(Reuters) - Puda Coal Inc, one of many Chinese companies to face U.S. regulatory scrutiny over their financial reporting, said it may face an enforcement action by the U.S. Securities and Exchange Commission.
In a statement released Friday night, Puda said it had received a Wells notice on December 28 indicating that the SEC may start proceedings to decide whether to suspend or revoke registrations for its securities because of the company’s failure to file timely, audited quarterly and annual reports.
Puda said it has until January 16 to raise any defenses, and is considering its options. The Taiyuan-based company also announced the December 20 resignation of a director, Jianfei Ni.
A U.S.-based spokesman for Puda did not immediately respond to a request for comment.
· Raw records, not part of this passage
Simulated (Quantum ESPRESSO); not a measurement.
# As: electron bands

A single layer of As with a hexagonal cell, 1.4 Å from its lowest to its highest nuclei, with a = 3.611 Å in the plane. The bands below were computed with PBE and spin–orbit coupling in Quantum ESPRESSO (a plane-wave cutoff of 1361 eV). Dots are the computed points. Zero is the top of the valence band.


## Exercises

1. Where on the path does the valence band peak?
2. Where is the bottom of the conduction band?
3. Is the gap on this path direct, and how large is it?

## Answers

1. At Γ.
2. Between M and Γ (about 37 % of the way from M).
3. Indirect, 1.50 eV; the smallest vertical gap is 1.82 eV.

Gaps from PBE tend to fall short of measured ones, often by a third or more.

In September, Puda said an internal probe found that Chairman Ming Zhao had transferred ownership of a large stake in a coal subsidiary to himself in 2009 without seeking formal shareholder approval, and that Chief Executive Liping Zhu was aware of the transaction.
Two months earlier, Puda’s auditor Moore Stephens resigned, and said audit reports for the 2009 and 2010 fiscal years should no longer be relied on with respect to the transfer and other suspect transactions.
Puda said it began the probe after a short seller of its stock published an article accusing Ming Zhao of engaging in a number of undisclosed transactions involving the coal unit.
Short-sellers have also issued research targeting many other Chinese companies in which they have short positions. These reports often cause the companies’ shares to fall.
Puda shares closed Friday down 2 cents at 48 cents on the Pink Sheets.